Splitting up the interval [1, 4] into 6 equally-spaced subintervals gives the partition
[1, 3/2], [3/2, 2], [2, 5/2], [5/2, 3], [3, 7/2], and [7/2, 4]
each with length (4-1)/6 = 1/2.
The endpoints of each subinteval form arithmetic sequences,
[tex]\ell_i=1+\dfrac{i-1}2=\dfrac12+\dfrac i2[/tex]
[tex]r_i=1+\dfrac i2[/tex]
([tex]\ell[/tex] for left, [tex]r[/tex] for right) with [tex]1\le i\le6[/tex].
The midpoints of each subinterval are, respectively,
5/4, 7/4, 9/4, 11/4, 13/4, and 15/4
which are prescribed by the sequence,
[tex]m_i=\dfrac{\ell_i+r_i}2=\dfrac{\frac32+i}2=\dfrac34+\dfrac i2[/tex]

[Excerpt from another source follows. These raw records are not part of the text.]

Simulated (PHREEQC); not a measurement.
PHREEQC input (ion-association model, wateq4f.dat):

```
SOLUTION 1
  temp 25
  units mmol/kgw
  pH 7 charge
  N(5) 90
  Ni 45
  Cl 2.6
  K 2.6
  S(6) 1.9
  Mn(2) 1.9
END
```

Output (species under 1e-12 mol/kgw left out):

([tex]m[/tex] for midpoint) where [tex]1\le i\le6[/tex].
The integral of [tex]f(x)=x^2+1[/tex] over the interval [1, 4] is approximated by the sum of the areas of rectangles with length equal to the base of each subinterval and height equal to [tex]f(m_i)[/tex], the value of [tex]f[/tex] at the midpoint of that subinterval:
[tex]\displaystyle\int_1^4(x^2+1)\,\mathrm dx\approx\sum_{i=1}^6f(m_i)\frac{4-1}6=\frac12\sum_{i=1}^6\left(\left(\frac34+\frac i2\right)^2+1\right)=\frac{383}{16}\approx\boxed{23.94}[/tex]
Compare to the actual value of the integral,
[tex]\displaystyle\int_1^4(x^2+1)\,\mathrm dx=24[/tex]